Tuesday, 3 July 2012

Taphophile Tragics


St Johns cemetery was established on the outskirts of Parramatta as a general burial ground for all denominations. Formerly the Parramatta stock paddock, it is the oldest existing European burial ground in Australia, the first interment being James Magee, a convict’s child, buried 31 January 1790. It contains the remains of notable persons associated with the foundation of the colony and many graves of those identified as having arrived with the First Fleet. There were ten burials in the cemetery by the end of 1790 and a further 67 in 1791.



I spent a while trying to find the notable graves listed in the guide which I had downloaded before my visit but had limited success. Their map was very difficult to follow and I wasn't sure that some of graves are still marked. I'll show you those that I did find over the next few weeks.


Its a really interesting little place and a surprise to find, located as it is next to a massive Westfield complex and surrounded by apartments and light industry. Well worth a visit but I'd recommend getting yourself onto a guided tour. Not sure who runs them, probably the Parramatta Historic Society, but the Parramatta Visitors Centre or the St John's Cathedral would know.


I gather the cemetery fell into disrepair at some stage. Its good to see that its now being well cared for.

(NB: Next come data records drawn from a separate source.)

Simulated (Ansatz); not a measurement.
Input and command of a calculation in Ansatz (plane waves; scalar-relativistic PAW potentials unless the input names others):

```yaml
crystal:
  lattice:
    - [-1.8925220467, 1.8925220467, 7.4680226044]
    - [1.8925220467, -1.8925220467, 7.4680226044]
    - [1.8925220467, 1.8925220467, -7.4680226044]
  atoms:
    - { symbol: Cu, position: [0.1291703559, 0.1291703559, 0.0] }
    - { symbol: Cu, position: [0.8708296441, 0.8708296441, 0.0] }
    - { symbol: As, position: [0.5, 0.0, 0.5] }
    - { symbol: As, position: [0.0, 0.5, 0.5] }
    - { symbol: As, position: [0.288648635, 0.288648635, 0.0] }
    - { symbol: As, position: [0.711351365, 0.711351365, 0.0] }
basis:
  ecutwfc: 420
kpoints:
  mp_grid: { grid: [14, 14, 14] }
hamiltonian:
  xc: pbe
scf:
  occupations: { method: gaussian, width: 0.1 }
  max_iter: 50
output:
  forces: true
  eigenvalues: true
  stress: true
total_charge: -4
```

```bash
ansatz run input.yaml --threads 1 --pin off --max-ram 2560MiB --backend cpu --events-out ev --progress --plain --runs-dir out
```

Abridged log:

This will show you its location, hemmed in by modern development just across from the rail line in Parramatta.

8 comments:

Jim said...

I've driven past this often but never stopped.

Julie said...

ahh ... I have read of this place and its treasures. I like to see those council workers and their mowers!

I will watch for your future posts and then go out for my own visit later in this year.

I think Samuel Marsden is out there, too. They cannot knock this down without immense fight. Even Frank Westfield cannot do this. I bet he would love to though.

Plots in NSW are held in perpetuity unless there is a government bill enacted over time.

Gemma Wiseman said...

This is like a fragile sanctuary defying time and the artificialities of progress! Amazing post!

hamilton said...

it has become a not so peaceful resting place for these poor souls who had endured so much just to get there.

hamilton said...

and by that I meant, Australia, not a grave :)

Nicola Carpenter said...

What a great looking cememtery. I look forward to your posts in the weeks to come.

Herding Cats

Francisca said...

Knowing how jittery the Chinese are about cemeteries (subject of my post), it's suprising to see this little one completely surrounded by residential as well as retail buildings.

CaT said...

i actually like it when the grass is up high around the graves. looks so much nicer, dont you think?